The commonly used example for Sagas is booking a trip. We need to ensure flight, car rental, and hotel are all booked or none are booked. If booking the flight fails, we cancel the hotel and car, etc. Sagas trade off atomicity for availability while still allowing us to manage failure, a common occurrence in distributed systems.

Compensation has a lot of applications as a UX principle because it’s really the only way to build loosely coupled, highly available services.

Calculated Recovery

Pat Helland describes computing as nothing more than “memories, guesses, and apologies.” Computers always have partial knowledge. Either there is a disconnect with the real world (warehouse is on fire) or there is a disconnect between systems (System A sold a Foo Widget but, unbeknownst to it, System B just sold the last one in inventory—oops!). Systems don’t make decisions, they make guesses. The guess might be good or it might be bad, but rarely is there certainty. We can wait to collect as much information as possible before making a guess, but it means progress can’t be made until the system is confident enough to do so.

Computers have memory. This means they remember facts they have learned and guesses they have made. Memories help systems make better guesses in the future, and they can share those memories with other systems to help in their guesses. We can store more memories at the cost of more money, and we can survey other systems’ memories at the cost of more latency.

It is a business decision how much money, latency, and energy should be spent on reducing forgetfulness. To make this decision, the costs of the increased probability of remembering should be weighed against the costs of occasionally forgetting stuff.

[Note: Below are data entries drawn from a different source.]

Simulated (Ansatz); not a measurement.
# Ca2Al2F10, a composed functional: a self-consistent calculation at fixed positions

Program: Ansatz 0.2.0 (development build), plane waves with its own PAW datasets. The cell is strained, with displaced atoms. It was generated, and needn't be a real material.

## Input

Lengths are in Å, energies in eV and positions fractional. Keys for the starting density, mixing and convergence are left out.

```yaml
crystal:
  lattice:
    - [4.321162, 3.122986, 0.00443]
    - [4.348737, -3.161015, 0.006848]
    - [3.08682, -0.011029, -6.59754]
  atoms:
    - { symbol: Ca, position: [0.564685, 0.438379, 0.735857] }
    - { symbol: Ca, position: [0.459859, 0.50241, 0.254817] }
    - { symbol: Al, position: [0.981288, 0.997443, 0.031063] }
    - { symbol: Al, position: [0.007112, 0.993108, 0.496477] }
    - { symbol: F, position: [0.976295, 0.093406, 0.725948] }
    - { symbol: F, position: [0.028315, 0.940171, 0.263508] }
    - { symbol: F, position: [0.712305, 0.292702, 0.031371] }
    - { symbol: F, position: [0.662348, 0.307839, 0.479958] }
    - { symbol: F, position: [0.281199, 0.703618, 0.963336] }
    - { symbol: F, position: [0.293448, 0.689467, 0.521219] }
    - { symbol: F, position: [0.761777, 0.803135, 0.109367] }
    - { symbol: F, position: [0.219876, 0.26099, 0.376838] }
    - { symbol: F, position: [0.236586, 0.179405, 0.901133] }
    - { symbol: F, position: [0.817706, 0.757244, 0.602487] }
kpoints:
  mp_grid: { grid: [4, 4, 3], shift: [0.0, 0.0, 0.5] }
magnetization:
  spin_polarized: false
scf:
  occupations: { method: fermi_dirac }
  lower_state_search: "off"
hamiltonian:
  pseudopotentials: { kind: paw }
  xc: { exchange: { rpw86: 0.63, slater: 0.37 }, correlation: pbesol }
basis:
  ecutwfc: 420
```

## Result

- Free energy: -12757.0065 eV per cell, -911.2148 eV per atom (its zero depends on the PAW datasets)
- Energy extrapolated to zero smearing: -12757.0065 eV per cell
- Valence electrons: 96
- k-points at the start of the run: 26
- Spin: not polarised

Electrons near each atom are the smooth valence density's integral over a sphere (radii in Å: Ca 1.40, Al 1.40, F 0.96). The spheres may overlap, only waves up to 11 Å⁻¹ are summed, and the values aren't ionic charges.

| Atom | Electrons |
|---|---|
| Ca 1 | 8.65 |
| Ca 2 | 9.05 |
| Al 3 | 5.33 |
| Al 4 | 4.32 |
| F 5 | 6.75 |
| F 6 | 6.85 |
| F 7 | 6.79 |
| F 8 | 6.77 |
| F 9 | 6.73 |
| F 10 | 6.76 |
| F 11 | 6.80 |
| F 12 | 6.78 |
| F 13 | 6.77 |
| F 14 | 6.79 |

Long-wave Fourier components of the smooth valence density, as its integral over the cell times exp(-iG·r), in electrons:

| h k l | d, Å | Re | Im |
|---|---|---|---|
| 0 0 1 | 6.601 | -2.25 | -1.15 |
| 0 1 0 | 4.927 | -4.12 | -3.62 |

Generally speaking, the more forgetfulness we can tolerate, the more responsive our systems will be, provided we know how to handle the situations where something is forgotten.

Sooner or later, a system guesses wrong. It sucks. It might mean we lose out on revenue; the business isn’t happy. It might mean the user loses out on what they want; the customer isn’t happy. But we calculate the impact of these wrong guesses, we determine when the trade-offs do and don’t make sense, we compensate, and—when shit hits the fan—we apologize.

Business realities force apologies.  To cope with these difficult realities, we need code and, frequently, we need human beings to apologize. It is essential that businesses have both code and people to manage these apologies.

Distributed systems are as much about failure modes and recovery as they are about being operationally correct. It’s critical that we can recover gracefully when something goes wrong, and often that affects the UX.

We could choose to spend extraordinary amounts of money and countless man-hours laboring over a system which provides the reliability we want. We could construct a data center. We could deploy big, expensive machines. We could install redundant fiber and switches. We could drudge over infallible code. Or we could stop, think for a moment, and realize maybe “sorry” is a more effective alternative. Knowing when to make that distinction can be the difference between a successful business and a failed one. The implications of distributed systems may be wider reaching than you thought.

If State Is Hell, SOA Is Satan

More and more companies are describing their success stories regarding the switch to a service-oriented architecture. As with any technological upswing, there’s a clear and palpable hype factor involved (Big Data™ or The Cloud™ anyone?), but obviously it’s not just puff.

While microservices and SOA have seen a staggering rate of adoption in recent years, the mindset of developers often seems to be stuck in the past. I think this is, at least in part, because we seek a mental model we can reason about. It’s why we build abstractions in the first place. In a sense, I would argue there’s a comparison to be made between the explosion of OOP in the early 90’s and today’s SOA trend. After all, SOA is as much about people scale as it is about workload scale, so it makes sense from an organizational perspective.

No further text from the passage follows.